Another Batting Collapse Leads to Another Defeat for West Indies

The Caribbean side’s struggles in the format continued when Kuldeep ended with the flattering figures of four for six from three overs and Jadeja supported with three for 37 from six overs, and they were dismissed for 114 in 23 overs after they were sent into bat.

hopeshwweWest Indies captain Shai Hope led his side’s batting with 43 and Alick Athanaze made 22, but no other batsman reached 20, and most of the batsmen were undone by the variations from Kuldeep’s wrist spin and Jadeja’s finger spin on an unpredictable Kensington Oval pitch.

Left-arm spinner Gudakesh Motie and leg-spinner Yannic Cariah caused a few anxious moments for the Indian batsmen, but once wicketkeeper-opener Ishan Kishan slammed seven fours and one six in 52 from 46 balls, there never any doubt about the result.

West Indies were gifted a few cheap wickets before Indian captain Rohit Sharma formalized the result with 163 balls remaining when he swung a delivery from Motie to the deep mid-wicket boundary for his second four.

The result meant the Caribbean side trail 0-1 in the three-match series, which continues on Saturday at the same venue.

Hope bemoaned the unpredictable nature of the pitch and the team’s lack of adequate preparation for his side’s loss, which comes on the heels of their failure to qualify for the ICC Men’s Cricket World Cup 2023 India in October, the first time West Indies will be missing the global showpiece.

“It was a tough day ‘at the office’,” he said. “We didn’t start well, but we fought back in the end and so I must commend the guys for the effort that they showed in the field, but runs on the board is always runs on the board, and we didn’t have enough.

“We need to put a little more focus on our preparation. The conditions we continue be playing in will continue to make it challenging for the batters especially. Batting is confidence, and cricket in general is confidence, and as a batter, if you do not have that confidence going into the game then you can expect to fail.
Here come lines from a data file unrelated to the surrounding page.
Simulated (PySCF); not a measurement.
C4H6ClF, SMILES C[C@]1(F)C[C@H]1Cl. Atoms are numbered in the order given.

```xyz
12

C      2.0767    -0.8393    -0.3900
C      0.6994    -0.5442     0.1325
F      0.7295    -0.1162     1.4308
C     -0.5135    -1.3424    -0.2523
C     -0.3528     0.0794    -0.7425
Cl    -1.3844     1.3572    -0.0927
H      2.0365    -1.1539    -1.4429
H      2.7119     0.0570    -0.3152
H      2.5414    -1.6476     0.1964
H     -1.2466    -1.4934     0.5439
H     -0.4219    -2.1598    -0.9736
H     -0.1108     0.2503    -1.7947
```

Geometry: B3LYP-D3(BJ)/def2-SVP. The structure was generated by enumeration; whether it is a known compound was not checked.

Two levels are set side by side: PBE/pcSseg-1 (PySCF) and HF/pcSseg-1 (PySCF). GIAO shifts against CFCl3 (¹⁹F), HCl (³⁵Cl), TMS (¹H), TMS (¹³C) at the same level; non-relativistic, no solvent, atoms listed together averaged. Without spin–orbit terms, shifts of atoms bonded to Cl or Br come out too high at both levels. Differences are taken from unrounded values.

“For us, our preparation needs to improve a little bit more, and that is from the backside of things, but our main focus is try to find ways to score runs and click more frequently as a batting group.”

Before a sparse crowd, West Indies ended the first Power Play on 52 for three after opener Kyle Mayers was caught at mid-on off pacer Hardik Pandya for two from a miscued pull in the third over, fellow left-hander Athanaze was caught at backward point off pacer Mukesh Kumar in the eighth over, and fellow opener Brandon King was bowled by Shardul Thakur for 17 in the next over.

A stand of 43 between Hope and the returning Shimron Hetmyer carried the Caribbean side to the threshold of 100 before things fell apart, and they lost their last seven wickets – all to the two left-arm spinners – for 26 in the span of 45 balls.

Hetmyer started the slide when Jadeja bowled him behind his back for 11, trying an ill-advised sweep, and the wickets of Rovman Powell for four and Romario Shepherd for a second-ball duck in three balls to slip catches off the same bowler had them underwater.

The West Indies batting was further torpedoed when Kuldeep bamboozled the rest of the batting, including Hope lbw in the 23rd over, playing an irresponsible reverse sweep, before Jayden Seales was caught at leg-slip for a third-ball duck to bring the innings to a close.

Seales got an early breakthrough for the home team when they took the field, and he got Shubman Gill caught at second slip for seven in the fourth over, a dismissal confirmed after the batsman unsuccessfully reviewed.

Motie and Cariah struck in between a volley of strokes from the Indian batsmen led by Kishan, but the visitors hardly broke a sweat in an audition for their younger batting aspirants ahead of the World Cup.

Master batsman Virat Kohli chose not to pad up and was not needed for them to complete the chase, and Rohit dropped himself down the batting order to seven.